Legacy of Stupidity
From the Economist's review of Legacy of Ashes:
The 1947 act that set up the agency gave it two tasks: briefing the president with intelligence and conducting secret operations for him abroad. In Mr Weiner's view the CIA was lamentable at both—and most presidents must take a share of the blame.
The CIA failed to warn the White House of the first Soviet atom bomb (1949), the Chinese invasion of South Korea (1950), anti-Soviet risings in East Germany (1953) and Hungary (1956), the dispatch of Soviet missiles to Cuba (1962), the Arab-Israeli war of 1967 and Saddam Hussein's invasion of Kuwait in 1990. It overplayed Soviet military capacities in the 1950s, then underplayed them before overplaying them again in the 1970s.
The record of covert action is little better. In Japan, France and Italy the CIA sought to protect democracy by buying elections. It sponsored coups in Guatemala, Iran, Syria and Iraq, where a Baath Party leader boasted in 1963, “We came to power on an American train.” When an invasion of Cuba masterminded by the agency failed, it plotted to kill Fidel Castro. In ascending order of bloodshed, it took a hand in military coups in South Vietnam, Chile and Indonesia.
One reckons many another tale of woe figures into Weiner's assessment, but this is a really nice synopsis of key debacles. We might throw the SOA in there for good measure.

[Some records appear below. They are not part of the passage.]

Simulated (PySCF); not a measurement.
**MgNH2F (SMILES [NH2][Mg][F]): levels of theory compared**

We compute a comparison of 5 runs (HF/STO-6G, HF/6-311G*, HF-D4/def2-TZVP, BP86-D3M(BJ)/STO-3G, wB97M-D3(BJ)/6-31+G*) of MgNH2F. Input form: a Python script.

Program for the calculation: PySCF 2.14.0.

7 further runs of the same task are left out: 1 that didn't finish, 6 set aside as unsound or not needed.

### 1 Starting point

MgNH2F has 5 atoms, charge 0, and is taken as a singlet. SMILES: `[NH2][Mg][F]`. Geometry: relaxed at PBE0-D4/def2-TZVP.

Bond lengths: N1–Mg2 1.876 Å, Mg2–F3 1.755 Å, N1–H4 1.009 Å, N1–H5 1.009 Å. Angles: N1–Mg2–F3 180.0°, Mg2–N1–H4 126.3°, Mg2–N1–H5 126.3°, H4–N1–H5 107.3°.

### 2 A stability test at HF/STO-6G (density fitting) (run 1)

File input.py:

We're not talking just operational ineptitude. We're talking about seriously stupid decision-making. Stupid and, in many cases, evil.Was such skulduggery worth it? Did the extra security for the United States outweigh the immediate human cost, the frequently perverse geopolitical consequences and the moral damage to American ideals? Doubters repeatedly warned presidents that on balance the CIA's foreign buccaneering did more harm than good. Mr Weiner has dug out devastating official assessments of covert operations from the 60 years he covers suggesting that many were not worth it. The sceptics were not peaceniks or bleeding hearts but hard-headed advisers at high levels of government.
What we really need is a good intelligence organization. Why is that so hard?